I’ve had these sunflowers a week and they’re still beautiful. The sun is shining today. But at night I end up having to turn the heater on still. Strange weather.
My day started by having to go get fasting blood taken. Typical stuff. The dogs aren’t accustomed to me being gone two days in a row. Then I ended up having to go out again.
Then I came out of a store and someone had hit me in the parking lot and dinged up my front fender. Of course they were long gone.
The jail birds have flown the coop twice today. Well, Abi ran out the door around my boot twice. Charlie once. I was lucky the second time because Abi shot off like a rocket and Charlie my next door neighbor was outside. He saw me struggling with boxes. And so Charlie ended up catching Charlie Ross.
I know some people find irises rather plain Janes, but I adore them. They look to me like they’re wearing ball gowns and going out to party. Delicate and curvy and brilliantly shaded in the deepest of purples.
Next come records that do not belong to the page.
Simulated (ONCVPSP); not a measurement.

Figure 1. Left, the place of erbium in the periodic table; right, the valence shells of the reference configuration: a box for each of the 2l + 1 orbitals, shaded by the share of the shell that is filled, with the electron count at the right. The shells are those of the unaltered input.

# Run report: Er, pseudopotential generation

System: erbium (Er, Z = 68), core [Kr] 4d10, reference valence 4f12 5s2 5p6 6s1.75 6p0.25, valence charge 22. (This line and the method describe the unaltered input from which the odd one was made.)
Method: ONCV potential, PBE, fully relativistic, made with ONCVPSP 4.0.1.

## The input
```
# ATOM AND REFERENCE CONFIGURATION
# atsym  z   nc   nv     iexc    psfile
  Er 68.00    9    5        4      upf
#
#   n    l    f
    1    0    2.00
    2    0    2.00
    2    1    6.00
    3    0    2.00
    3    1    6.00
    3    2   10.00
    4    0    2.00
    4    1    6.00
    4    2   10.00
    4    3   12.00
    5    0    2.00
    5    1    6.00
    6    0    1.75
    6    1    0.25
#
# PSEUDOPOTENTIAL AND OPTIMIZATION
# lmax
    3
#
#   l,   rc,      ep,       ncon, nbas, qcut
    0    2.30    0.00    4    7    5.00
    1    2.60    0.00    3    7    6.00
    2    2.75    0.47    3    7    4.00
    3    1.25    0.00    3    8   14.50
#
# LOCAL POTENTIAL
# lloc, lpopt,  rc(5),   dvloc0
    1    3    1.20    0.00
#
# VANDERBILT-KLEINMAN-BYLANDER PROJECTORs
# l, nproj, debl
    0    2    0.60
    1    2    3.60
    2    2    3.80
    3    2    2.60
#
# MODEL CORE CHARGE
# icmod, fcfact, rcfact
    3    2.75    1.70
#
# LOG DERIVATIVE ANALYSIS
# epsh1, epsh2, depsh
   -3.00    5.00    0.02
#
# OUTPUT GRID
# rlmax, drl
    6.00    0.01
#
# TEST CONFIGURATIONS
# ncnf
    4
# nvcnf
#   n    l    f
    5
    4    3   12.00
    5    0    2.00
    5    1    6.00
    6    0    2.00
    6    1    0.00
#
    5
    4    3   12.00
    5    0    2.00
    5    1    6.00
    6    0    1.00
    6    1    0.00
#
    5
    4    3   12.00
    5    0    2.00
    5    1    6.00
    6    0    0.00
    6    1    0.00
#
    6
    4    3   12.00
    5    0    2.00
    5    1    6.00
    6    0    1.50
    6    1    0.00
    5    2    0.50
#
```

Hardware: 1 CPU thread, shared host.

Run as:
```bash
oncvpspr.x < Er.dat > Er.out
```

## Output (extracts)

I love my patio space. I love planting flowers and looking out the window at them. I love standing at the patio door at night and gazing at them as darkness falls. This little piece of heaven out there is just right for me. It makes me smile.
I feel like I’ve been smiling a lot more lately. Not sure if it’s just the “finally got moved in” feeling you get at the end of a long packing and sorting and pitching things relocation. Or it’s just being in a different house. (Sometimes I felt like the little blue house was, well, haunted or something. Had strange vibes.) Bad luck seemed to ensue there. Bad blood. Just somehow bad.
|(Daisies ready to burst forth.)|
I had to go over there today because some boxes from Walmart somehow ended up being delivered there. My daughter was there. I was apprehensive all the way over. But we had a nice chat.
I don’t know how to describe my feelings about that. A myriad of emotions swept over me. I wanted so badly to shove this “need to act like near strangers” thing out of the way, and just let my feelings for her out. She is my daughter and I love her. And I don’t know what’s going on. But still, whatever it is, I am her mother and I just want this bad blood gone and I want to hug her thin shoulders.
And that makes me so sad because of the things we are missing out on. And the time we are losing that we will never ever get back.
I just don’t know how things got so out of control and ended up like this. But I am one of those people that just wants to get the tools out and fix it.
And so I sit here crying and looking out my window at the patio because I was near, but yet so far.
I wanted all the stuff to just go away and hear her laugh. She has a wonderful laugh. And I haven’t heard it in a very long time. I haven’t seen her smile. I haven’t seen her happy. And that makes me unhappy too.
I talked about it with my doctor yesterday. And she kept telling me: “You’re in a different place and you need to let it go. You can’t change it. All you can do is let it go.”
But how do you let go a little cherub of a child with curly reddish blond hair that always managed to say something delightfully funny? How do you erase memories and worst of all, perhaps never get the chance to make new ones?
I feel like I will just cry forever over this. “You have to let it go,” she kept repeating. “But why?” I wanted to ask her. What is so wrong that she can’t just sit down and let it spill and we could get it out of the way and move on? But move on together.
When I moved here, I envisioned something so very different. It didn’t occur to me that that would not happen. It never occurred to me that I’d fall and it would be life-altering. Or that she’d put up this wall and find such fault with me she’d never take it down.
I don’t like oblique references and silence between people who should love one another, and a vault that you have to put all your feelings and memories into and lock them up in a dark place.
I didn’t have to knock on the door where she was inside working alone. I just couldn’t stop myself from doing so. I just wanted to see her.
The curly reddish blond hair is gone and her face is taut with something I can’t decipher.
But I just wanted to see her.
And then after a brief but amicable chat she went back inside and I started to drive away. After just a block or so, I turned around and went back. I’d thought up something else important enough for an excuse to go back. I knocked on the door and she came to answer it. So strange. It use to be me in there and her out here.
I gave her the bit of information that I didn’t need to go back to tell her. I couldn’t help myself. I had to look at her again before I put that glimpse of her back in the dark vault and locked it shut.